The structural similarity index (SSIM) is a quality metric used to measure the similarity between two images [21]. This metric is correlated with the perception of the human visual system. The SSIM is defined as follows:

$SSIM (f, g) = \frac{(2 μ_{f} μ_{g} + c_{1}) (2 σ_{f g} + c_{2})}{(μ_{f}^{2} + μ_{g}^{2} + c_{1}) (σ_{f}^{2} + σ_{g}^{2} + c_{2})},$

(6)

where $μ_{f}$ and $μ_{g}$ , $σ_{f}$ and $σ_{g}$ , and $σ_{f g}$ represent the local means, standard deviations, and cross-covariance of images f and g, respectively. Regularization constants $c_{1}$ and $c_{2}$ are very small values that prevent zeros in the denominator. The SSIM value varies between 0 and 1. An SSIM index close to 1 shows an ideal agreement between the images, whilst a value of 0 shows no correlation between the images [20,21].
The contrast-to-noise ratio (CNR) is a widely used metric to evaluate imaging quality. It helps to understand how easily low-contrast objects can be distinguished from their surroundings [22,23]. The CNR is calculated by dividing the signal difference between the target region and the background by the sum of the noise in both regions (Equation (7)) [24]. In particular, the larger the signal difference and the smaller the noise, the higher the CNR, which indicates better image quality [22,23].
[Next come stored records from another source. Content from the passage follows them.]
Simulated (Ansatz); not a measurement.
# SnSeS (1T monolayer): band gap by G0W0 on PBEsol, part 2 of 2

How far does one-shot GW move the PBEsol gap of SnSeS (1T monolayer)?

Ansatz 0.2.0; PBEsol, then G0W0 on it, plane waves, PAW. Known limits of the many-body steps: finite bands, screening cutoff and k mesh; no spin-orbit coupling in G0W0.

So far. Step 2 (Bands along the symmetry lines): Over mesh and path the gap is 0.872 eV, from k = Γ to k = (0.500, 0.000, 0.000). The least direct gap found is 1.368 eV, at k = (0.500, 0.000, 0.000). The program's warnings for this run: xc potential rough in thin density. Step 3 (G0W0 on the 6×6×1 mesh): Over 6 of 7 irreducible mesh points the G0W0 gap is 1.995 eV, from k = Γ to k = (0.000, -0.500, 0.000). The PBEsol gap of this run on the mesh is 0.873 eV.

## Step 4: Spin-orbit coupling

$C N R = \frac{| S_{T} - S_{B} |}{σ_{T} + σ_{B}},$

(7)

where $S_{T}$ and $S_{B}$ represent the average of selected area and background in the reconstructed/denoised image, respectively, while $σ_{T}$ and $σ_{T}$ stand for the standard deviation (SD) of the selected area and background area, respectively.

3. Methodology

3.1. Synthetic Spectral CT Data

To simulate an X-ray source spectrum, we used SpeckPy software (v2.0) [25]. The simulation used a tube voltage of 150 kVp and a tungsten reflection target at an angle of 12 degrees with filtering of 4 mm aluminium, 1 mm beryllium, and 1000 mm air. The width of the energy bin [keV] was selected as 0.5 keV, and the exposure setting was selected as 1 mAs. To simulate a spectral resolution of 1 keV, we created 131 spectral energy bins between 20 and 150 keV. Specifically, we interpolated the source spectrum between 19.550 and 150.450 keV with an initial resolution of 0.1 keV before averaging the X-ray flux over 10 neighbouring energy bands. To normalise the X-ray fluence of the source, we assumed an X-ray exposure time that would guarantee the detection of 60,000 photons for each pixel when summed over all energy channels. Figure 2a illustrates the source spectrum obtained using SpekPy [25], while Figure 2b demonstrates the normalised X-ray source spectrum with the number of photons per energy bin on the y axis in the energy range of 20 to 150 keV. In both spectra, the y axis shows the number of photons, and the x axis represents the energy levels in keV.

We created two 2D phantoms (each with spatial dimensions of 100 × 100) containing four distinct objects, with each object composed of a different material. We utilised the X-ray DB Python library, which provides attenuation profiles of materials for various elements and compounds, to simulate our phantoms. We sourced the densities of the selected materials from the PubChem database [26]. Densities were spatially modulated using a sinusoidal function to simulate relative density variations throughout the object. We assigned the X-ray attenuation coefficients of the material to objects (shown in Figure 3) and the background to zero. The choice of the 8 materials used in the experiment and the selection of the spatial size of the phantoms were inspired by a study of a multi-spectral dataset [27]. Figure 3 presents a visualisation of the two phantoms, each showing a distinct energy level (

45 keV

and

70 keV

), highlighting the differentiation in the appearance of the phantoms and their respective objects when observed in different energy channels. Water, olive oil, nitromethane, and acetone are selected for the first phantom (Figure 3a), and methanol, ethylenediamine, aluminium, and nitrobenzene are chosen for the second phantom (Figure 3b).

To generate simulated test data, we used the 2D spectral CT phantoms and generated sinograms of 1D projections (

y_{E_{1}}, y_{E_{2}}, \dots, y_{E_{N}}

) using the geometry described below over the full angular range of

360^{\circ}

with

1^{\circ}

increments and corrupted these with Poisson noise using the source spectrum (

I_{0} (E)

) discussed above. If

y^{p} (E)

is the simulated clean X-ray attenuation value for one pixel in the projections, then the noisy pixel (

{\tilde{y}}^{p} (E)

) for that energy is distributed as follows:

I_{0} (E) e^{- {\tilde{y}}^{p} (E)} \sim Poisson (I_{0} (E) e^{- y^{p} (E)}),

(8)

All noisy projections were split into 4 sets

(K = 4)

, and each of them was reconstructed with the FBP algorithm.

A linear array detector was simulated with 0.8 mm wide pixels in a 256-pixel array. The scanning geometry used a 57.50 cm distance between the X-ray source and the object and a 58.05 cm distance between the object and the detector, simulating the setup reported in [27].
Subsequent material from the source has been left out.